Farnace is said to have been Vivaldi’s own favorite among his operas. It was certainly one of the most successful, being frequently revived following its first performances at Venice’s Teatro S. Angelo during the Carnival period of 1727. The libretto was by Antonio Luccini, with whom Vivaldi had collaborated previously, most recently on Dorilla in Tempe in 1726. (Incidentally, if the 1993 Pierre Verany set of Dorilla can still be found it should be snapped up. It is one of the best recordings of a Vivaldi opera made to date). In the instance of Farnace, the book was not new, having originally been prepared for Vinci, who set it twice, in 1724, and again in 1729. The plot concerns the fortunes of the beleaguered Farnace, the eldest son of King Mitridate, King of Pontus. Farnace treacherously betrayed his father, an implacable foe of Roman colonialism, the story of which and Mitridate’s subsequent noble suicide is told in Racine’s play (and, with variants, in Mozart’s early opera seria). His successor has now been defeated by an alliance between the Roman forces of Pompey and Mitridate’s vengeful wife, in Farnace called Berenice. To add dramatic spice to this scenario, Farnace is married to Tamiri, Berenice’s daughter by another husband.
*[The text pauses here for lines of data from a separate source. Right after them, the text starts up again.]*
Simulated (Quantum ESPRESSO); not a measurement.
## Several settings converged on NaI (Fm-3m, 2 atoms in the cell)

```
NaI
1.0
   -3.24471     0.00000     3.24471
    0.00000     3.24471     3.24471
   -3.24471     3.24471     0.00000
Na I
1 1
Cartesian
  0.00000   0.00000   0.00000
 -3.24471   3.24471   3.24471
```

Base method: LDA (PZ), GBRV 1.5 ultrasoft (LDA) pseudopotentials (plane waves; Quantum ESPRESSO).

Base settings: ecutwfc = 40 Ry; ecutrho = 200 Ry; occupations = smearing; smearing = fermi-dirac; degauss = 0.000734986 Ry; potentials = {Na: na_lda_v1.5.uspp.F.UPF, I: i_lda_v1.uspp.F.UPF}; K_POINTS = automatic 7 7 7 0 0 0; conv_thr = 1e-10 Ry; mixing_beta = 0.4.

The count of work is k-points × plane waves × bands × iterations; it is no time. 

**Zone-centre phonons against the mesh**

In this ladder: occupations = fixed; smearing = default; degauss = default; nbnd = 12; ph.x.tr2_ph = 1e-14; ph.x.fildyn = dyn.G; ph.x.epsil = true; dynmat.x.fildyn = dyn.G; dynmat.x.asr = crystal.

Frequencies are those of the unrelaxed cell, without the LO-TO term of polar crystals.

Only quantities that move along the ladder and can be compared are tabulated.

The stage is thus set for the powerful emotional situations that arise in Farnace, which opens with the eponymous king demanding of Tamiri the sacrifice of both her and his young son in the event of final defeat. At the heart of the opera lie the conflicting emotions of the proud, stubborn king, his autocratic relationship with his wife, and tender love for his son. Leaving aside his previous treachery, barely alluded to here, he cuts a dignified and poignant figure who has something in common with Handel’s Bajazet in Tamerlano. Vivaldi gives him a fine variety of contrasting arias, the finest of which, “Gelido in ogni vena” has already been mentioned in the above interview. It comes in the second of the three acts, as he mistakenly believes that Tamiri has carried out his orders to kill their son. Starting from a deep, throbbing bass, the aria is pervaded by slow, tragically inflected falling scales, over which the distraught father pours out his grief. The effect is quite overwhelming, particularly given the intensity of Zanasi’s superbly projected singing. He is equally convincing as magisterial authoritarian (or bullying husband—take your pick) in “Ricordati che sei” (act I), and in the heroic defiance of “Spogli pur l’inguista Roma” (act II). This is another splendid aria, the furious tremolando strings and angularity in both orchestral and vocal parts vividly conveying the anger Farnace directs toward “iniquitous Rome.” As Savall mentioned, the role was written for a tenor, but Zanasi’s splendid vocal acting and mostly accurate singing over a wide range fully justifies Savall’s decision to use a baritone.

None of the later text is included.